DCEW Site: Boise Ridge Weather (BRW)
Location (Lat/Long): 43.75876, -116.090404
Elevation: 2114 m
Reporting Since: November 2011
Site Notes: The site is within the boundaries of Bogus Basin Mountain Recreation Area and just outside the northern margin of Dry Creek Experimental Watershed (DCEW). It lies on a small knob to the east of Deer Point and receives relatively significant snow fall (more than 1.5 meters snow depth was observed in the 2011 water year).
The soil in the area is a sandy loam with gravel and an average observed depth of not more than 35 cm. Large fragments of fractured granodioritic basement rock litter the soil, forming the source of the gravel. Vegetation cover in the area is dominated by Douglas fir and Ponderosa pine with the station lying in a small forest clearing. Understory shrubs are dense in the area ranging from 0.5-1.0 meter in height.

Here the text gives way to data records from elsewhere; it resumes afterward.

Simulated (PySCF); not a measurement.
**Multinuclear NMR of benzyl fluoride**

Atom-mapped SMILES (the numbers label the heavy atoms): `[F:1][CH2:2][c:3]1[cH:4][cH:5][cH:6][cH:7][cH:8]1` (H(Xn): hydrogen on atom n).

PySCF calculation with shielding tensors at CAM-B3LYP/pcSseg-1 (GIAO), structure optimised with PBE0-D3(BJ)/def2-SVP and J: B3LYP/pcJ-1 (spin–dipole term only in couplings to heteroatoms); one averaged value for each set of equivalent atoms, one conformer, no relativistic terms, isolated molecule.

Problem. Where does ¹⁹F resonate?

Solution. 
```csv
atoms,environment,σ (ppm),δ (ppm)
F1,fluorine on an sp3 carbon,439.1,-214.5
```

BRW station was programmed and installed in the Fall 2010 with data collection beginning on November 15, 2011. Instrumentation measures the following variables: air temperature, relative humidity, wind speed and direction, atmospheric pressure, short-wave and long-wave radiation (incoming and outgoing), ground surface temperature, snow depth, liquid precipitation, soil moisture, soil temperature, and soil heat flux. Soil moisture is recorded with four sensors in two pits. Pits one and two are located 4.5 meters southeast and 4.5 meters northwest of the main tower, respectively. Each pit measures water content and soil temperature at 5.0-20 cm depth. Soil heat flux is measured at four separate pits, approximately 2.5 meters from the tower in the cardinal directions. The heat flux plates are installed at 8 cm depth. Snow depth is recorded with two independent sensors, one of which was not operational until Summer 2012. Wind is measured with a two-dimensional sonic anemometer which is prone to occasional data gaps during extreme weather events due to riming on the sensor prongs. The station is powered with a 60 watt solar panel and transmits telemetric signal via radio waves.
The Boise State Cryosphere Geophysics and Remote Sensing (CryoGARS) group, headed up by H. P. Marshall, conducts ongoing field research nearby BRW station including snow pit characterization and non-destructive radar techniques to improve the estimation of physical snow properties.